Monday, June 23, 2008

 

Timber and Wood

Oliver Rackham, The History of the Countryside (London: J.M. Dent & Sons Ltd, 1986), p. 67:
The wood therefore yields two products, timber from the trunks of the timber trees, and wood from coppice stools or suckers (plus the branches of felled timber trees). Timber and wood had different uses and are not to be confused; we talk of 'timber' buildings and 'wood' fires. Wood is rods, poles, and logs, used for fencing, wattlework, and many specialized purposes but in large quantities for fuel. Timber is the stuff of beams and planks and is too valuable (and too big) to burn.
In Latin there seems to be a similar distinction between materia or materies (timber) and lignum (wood). See Pliny, Natural History 16.76.206 (tr. John Bostock and H.T. Riley):
Next after them comes the cornel, although it can hardly be looked upon as timber [materies], in consequence of its remarkable slimness; the wood [lignum] of it, in fact, is used for hardly any other purpose than the spokes of wheels, or else for making wedges for splitting wood, and pins or bolts, which have all the hardness of those of iron.

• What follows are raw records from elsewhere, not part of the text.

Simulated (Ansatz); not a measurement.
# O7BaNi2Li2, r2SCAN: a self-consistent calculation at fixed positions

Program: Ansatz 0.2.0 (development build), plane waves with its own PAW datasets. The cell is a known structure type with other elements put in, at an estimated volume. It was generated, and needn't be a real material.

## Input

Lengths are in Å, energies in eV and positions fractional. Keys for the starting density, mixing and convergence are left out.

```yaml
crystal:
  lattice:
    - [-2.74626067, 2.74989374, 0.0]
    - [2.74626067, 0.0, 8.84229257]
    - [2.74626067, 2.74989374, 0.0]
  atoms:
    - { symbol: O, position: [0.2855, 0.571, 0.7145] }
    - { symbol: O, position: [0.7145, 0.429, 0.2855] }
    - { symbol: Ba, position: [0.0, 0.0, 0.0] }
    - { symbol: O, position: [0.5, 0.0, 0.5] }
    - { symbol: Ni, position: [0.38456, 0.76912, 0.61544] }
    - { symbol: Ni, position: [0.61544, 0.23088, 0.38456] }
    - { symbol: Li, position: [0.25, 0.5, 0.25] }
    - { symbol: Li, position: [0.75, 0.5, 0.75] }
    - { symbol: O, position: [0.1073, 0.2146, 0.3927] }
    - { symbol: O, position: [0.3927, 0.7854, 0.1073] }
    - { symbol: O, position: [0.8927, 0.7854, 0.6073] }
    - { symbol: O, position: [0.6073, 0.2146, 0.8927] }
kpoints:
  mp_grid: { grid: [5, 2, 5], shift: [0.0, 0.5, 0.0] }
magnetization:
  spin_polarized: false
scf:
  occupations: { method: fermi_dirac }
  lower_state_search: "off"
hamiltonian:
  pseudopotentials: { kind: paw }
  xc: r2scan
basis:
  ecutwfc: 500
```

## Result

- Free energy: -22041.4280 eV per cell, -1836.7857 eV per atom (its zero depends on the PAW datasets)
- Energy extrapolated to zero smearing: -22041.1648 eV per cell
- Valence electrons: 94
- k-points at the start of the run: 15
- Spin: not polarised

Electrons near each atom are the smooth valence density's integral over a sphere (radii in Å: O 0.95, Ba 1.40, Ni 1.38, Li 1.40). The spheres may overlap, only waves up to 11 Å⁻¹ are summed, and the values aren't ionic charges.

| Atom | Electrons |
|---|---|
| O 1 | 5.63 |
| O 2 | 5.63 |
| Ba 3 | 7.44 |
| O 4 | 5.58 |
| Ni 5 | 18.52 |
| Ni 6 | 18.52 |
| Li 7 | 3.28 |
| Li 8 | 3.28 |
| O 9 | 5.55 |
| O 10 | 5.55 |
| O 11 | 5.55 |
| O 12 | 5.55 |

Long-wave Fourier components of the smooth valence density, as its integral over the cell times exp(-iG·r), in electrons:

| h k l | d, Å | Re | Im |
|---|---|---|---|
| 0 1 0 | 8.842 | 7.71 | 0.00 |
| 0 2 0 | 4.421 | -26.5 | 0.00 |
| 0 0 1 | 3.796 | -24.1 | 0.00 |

ab iis proxima est cornus, quamquam non potest videri materies propter exilitatem, sed lignum non alio paene quam ad radios rotarum utile aut si quid cuneandum sit in ligno clavisve figendum ceu ferreis.
and Justinian, Digest 32.1.55 (Ulpianus, On Sabinus, Book XXV, tr. S. P. Scott):
The term "wood" is a general one, and is divided into building material [materia] and ordinary wood [lignum]. Building material consists of what is necessary in the construction and support of houses; ordinary wood is anything which is intended for fuel.

Ligni appellatio nomen generale est, sed sic separatur, ut sit aliquid materia, aliquid lignum. materia est, quae ad aedificandum fulciendum necessaria est, lignum, quidquid conburendi causa paratum est.